Time Magazine heralded the Gaddafi's conversion with a headline; Why Gaddafi is now a Good Guy. It noted that, "Even though Gaddafi has done little to loosen his dictatorship, British Prime Minister Tony Blair and French President Jacques Chirac, among other statesmen, have already visited Libya to signal the West's pleasure. President Bush, or his successor, could be next to visit the leader in his tent."
The diplomatic contacts went hand in hand with weapons and energy contracts and it was all good until those rehabilitated al Qaeda allies, the LGIF, began stirring the pot.
Now things have turned upside down again. The military leadership of the Libyan rebellion is wall to wall LGIF with their links to al Qaeda. The NATO military machine may have taken some advice from its deradicalized allies. There have been reports of NATO bombings in urban areas with a range of civilian casualties. Unfortunately, on May 10, the United Nations Office for the Coordination of Human Affairs stopped its tally of civilian casualties. That was our only chance to know how many Libyans had to be killed in the name of freedom.
So what about the end of al Qaeda announced Monday? What about a Libyan revolutionary military command infested by al Qaeda sympathizers? It doesn't really matter, it appears. The Libyan effort is about something more important - oil (Libya to honor all legal oil deals, August 24)

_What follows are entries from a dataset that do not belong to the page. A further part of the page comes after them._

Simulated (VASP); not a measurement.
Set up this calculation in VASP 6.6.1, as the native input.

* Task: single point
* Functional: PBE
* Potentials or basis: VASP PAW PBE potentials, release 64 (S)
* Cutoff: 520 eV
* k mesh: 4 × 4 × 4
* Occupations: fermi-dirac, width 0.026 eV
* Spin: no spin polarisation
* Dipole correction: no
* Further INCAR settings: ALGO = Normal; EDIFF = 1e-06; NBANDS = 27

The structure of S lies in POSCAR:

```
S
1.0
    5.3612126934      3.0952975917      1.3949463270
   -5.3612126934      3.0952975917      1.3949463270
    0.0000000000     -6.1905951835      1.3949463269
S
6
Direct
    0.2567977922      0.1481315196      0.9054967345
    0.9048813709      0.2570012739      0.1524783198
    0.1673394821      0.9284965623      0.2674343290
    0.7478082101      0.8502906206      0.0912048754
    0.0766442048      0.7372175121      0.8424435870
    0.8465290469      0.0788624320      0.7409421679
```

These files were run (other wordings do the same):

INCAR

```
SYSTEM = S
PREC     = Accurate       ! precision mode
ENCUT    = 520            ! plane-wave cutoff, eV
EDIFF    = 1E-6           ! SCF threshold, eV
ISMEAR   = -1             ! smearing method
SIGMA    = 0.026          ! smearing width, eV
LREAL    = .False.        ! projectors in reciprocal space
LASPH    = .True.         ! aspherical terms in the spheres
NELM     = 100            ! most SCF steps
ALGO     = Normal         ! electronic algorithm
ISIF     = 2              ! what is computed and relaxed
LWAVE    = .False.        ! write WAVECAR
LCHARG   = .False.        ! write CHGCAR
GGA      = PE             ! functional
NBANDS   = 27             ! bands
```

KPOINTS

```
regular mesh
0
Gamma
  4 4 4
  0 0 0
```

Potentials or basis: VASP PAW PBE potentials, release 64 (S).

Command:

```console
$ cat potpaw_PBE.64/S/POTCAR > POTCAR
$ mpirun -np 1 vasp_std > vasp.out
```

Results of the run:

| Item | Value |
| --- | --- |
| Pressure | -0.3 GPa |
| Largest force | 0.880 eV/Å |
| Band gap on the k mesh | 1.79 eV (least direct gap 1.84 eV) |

Just a few years after pronouncing Gaddafi civilized, the US now demands that he leave Libya. Instead of selling him billions in weapons, NATO forms an alliance with a revolutionary military command dominated by members of an organization with strong historical ties to al Qaeda. It is all about oil. Whoever has it is our friend. Those who had but could not hold the oil concession are forgotten.
The United States and Europe have no permanent friends or enemies, to borrow a phrase, just a permanent lust for oil. That can justify any sequence of events. Just bet on the winner and get the goods.